Summer baseball for Florida?

Strangely, major league baseball has never had a franchise in Florida, a state that cheerfully supports many spring training camps. The folks of Tampa Bay may change that someday, if the game ever decides it's ready to expand again.

The Pinellas Sports Authority was created three years ago by the state Legislature to study the feasibility of building and operating a sports complex in Pinellas County. Not long ago the organization came out with some slick promotional material stating that Tampa Bay is eager and ready for a big-league team, which would play its games in "the most exciting baseball stadium in the world."

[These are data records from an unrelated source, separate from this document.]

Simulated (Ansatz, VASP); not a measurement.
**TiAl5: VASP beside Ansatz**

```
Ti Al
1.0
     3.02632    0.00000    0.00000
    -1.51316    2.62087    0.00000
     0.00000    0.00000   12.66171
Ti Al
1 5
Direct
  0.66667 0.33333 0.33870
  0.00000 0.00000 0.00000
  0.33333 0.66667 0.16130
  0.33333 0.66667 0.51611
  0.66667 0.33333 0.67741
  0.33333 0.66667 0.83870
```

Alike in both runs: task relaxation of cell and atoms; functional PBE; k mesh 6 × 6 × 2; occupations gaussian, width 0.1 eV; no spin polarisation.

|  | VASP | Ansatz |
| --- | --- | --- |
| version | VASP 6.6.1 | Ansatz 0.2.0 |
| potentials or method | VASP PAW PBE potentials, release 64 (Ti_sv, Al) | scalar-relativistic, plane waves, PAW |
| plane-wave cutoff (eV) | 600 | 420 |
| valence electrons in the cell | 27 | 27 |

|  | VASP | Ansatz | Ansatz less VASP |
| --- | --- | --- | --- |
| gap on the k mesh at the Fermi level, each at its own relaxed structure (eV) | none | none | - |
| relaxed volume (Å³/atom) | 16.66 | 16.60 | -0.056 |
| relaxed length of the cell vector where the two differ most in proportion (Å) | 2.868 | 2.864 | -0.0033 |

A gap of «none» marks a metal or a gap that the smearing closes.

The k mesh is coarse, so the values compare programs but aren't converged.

That, at least, is what project architect Ralph Myers calls the 45,000-seat stadium now on the drawing board. Myer's partner was involved in planning Royals Stadium in Kansas City, Detroit's Silverdome, and the New Jersey Meadowlands. The most interesting feature of the proposed stadium would be a huge fiber-glass canopy that would shelter the field from rain and catch prevailing breezes.

The approximately 1.5 million people living in the St. Petersburg-Tampa area make it the nation's 24th-largest metropolitan area. Tampa Bay is already supporting two professional teams, football's Buccaneers and soccer's Rowdies, and figures it has the edge over cities like Buffalo, Indianapolis, and New Orleans in eventually landing an expansion baseball club.

It chief rivals might be Washington, Denver, and Miami.

Some people possibly assume that Because six existing clubs have their winter homes in Tampa Bay, residents may get burned out on baseball. But perhaps not. the minor league St. Petersburg Cardinals led Class A in attendance in 1979.